Class declaration in Java vs in Kotlin

2
votes

I am new to Kotlin and I have the following doubt -

Using the Java to Kotlin converter (this Link), I converted the following Java code to Kotlin.

Java Class:

  public class Person { 
    private String name; 
    private int age; 

    public Person(String name, int age) { 
        this.name = name; 
        this.age = age; 
    }

    public String getName() {
        return name;
    }

    public int getAge() {
        return age;
    }

    public void setName(String name) {
        this.name = name;
    }
    public void setAge(int age) {
        this.age = age;
    }
  }

Generated Kotlin Class:

class Person(name:String, age:Int) {
  var name:String
  var age:Int = 0
  init{
    this.name = name
    this.age = age
  }
}

But I don't understand how the Java Code and the generated Kotlin code are equivalent because the visibility modifiers of the class data members change from private(in Java) to public(in Kotlin).

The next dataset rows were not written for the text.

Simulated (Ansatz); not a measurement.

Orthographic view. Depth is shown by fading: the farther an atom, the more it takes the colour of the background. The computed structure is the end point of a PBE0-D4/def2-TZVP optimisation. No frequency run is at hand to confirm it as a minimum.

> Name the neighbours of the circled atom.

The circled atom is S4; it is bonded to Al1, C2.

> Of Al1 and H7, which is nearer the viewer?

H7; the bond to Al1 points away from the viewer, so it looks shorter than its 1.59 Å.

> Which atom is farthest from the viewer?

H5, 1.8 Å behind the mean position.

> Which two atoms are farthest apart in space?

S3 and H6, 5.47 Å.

I believe that if the visibility modifiers are preserved(the data members are declared private in Kotlin), getters and setters will have to be created in Kotlin too and only then should they be equivalent.

3
javakotlin
Try to avoid having links as reference since they tend to be outdated after some timeAndreas Mattisson
Actually it should just be class Person(var name:String,var age:Int). Your Kotlin code has more boilerplate. Btw the converter is not perfect (at the moment) at all so better do it manually if you can.Enzokie
Okay. Duly noted.Sumanth Sugunendran

3 Answers

1
votes

in Kotlin, it implicitly creates getters and setters for the fields (which you had in Java as well). As these are public, the fields themselves become effectively public.

Effectively your Java code with the simplistic getters and setters was the equivalent of having public fields because of the nature of the getters and setters (no validation etc.).

Had your setters done for example null checks and thrown IllegalArgumentExceptions, the code'd have been different.

0
votes

public member in Kotlin is not equivalent to public member in Java. It is still invisible to public when accessed by other Java class. You need to add @JvmField in front of the var to make it equivalent to public member in Java.

For Kotlin class Foo { var bar = 1 }. To access it by Java, new Foo().bar does not compile. You have to use new Foo().getBar(). bar is still a private member with getter and setter in the perspective of Java.

Changing the Kotlin code to class Foo { @JvmField var bar = 1 }, it truly becomes a public member in Java. You can then access it by Java using new Foo().bar

0
votes

There are getters, in cases with val, setters in case var. Access to the field for reading or changing always passes through them. You can notice them when using the Kotlin class from the java class.

If getters or setters describe the default behavior, then point them in the code does not make sense.

PS: if you convert your java class to Kotlin class, will like

class Person(var name: String?, var age: Int)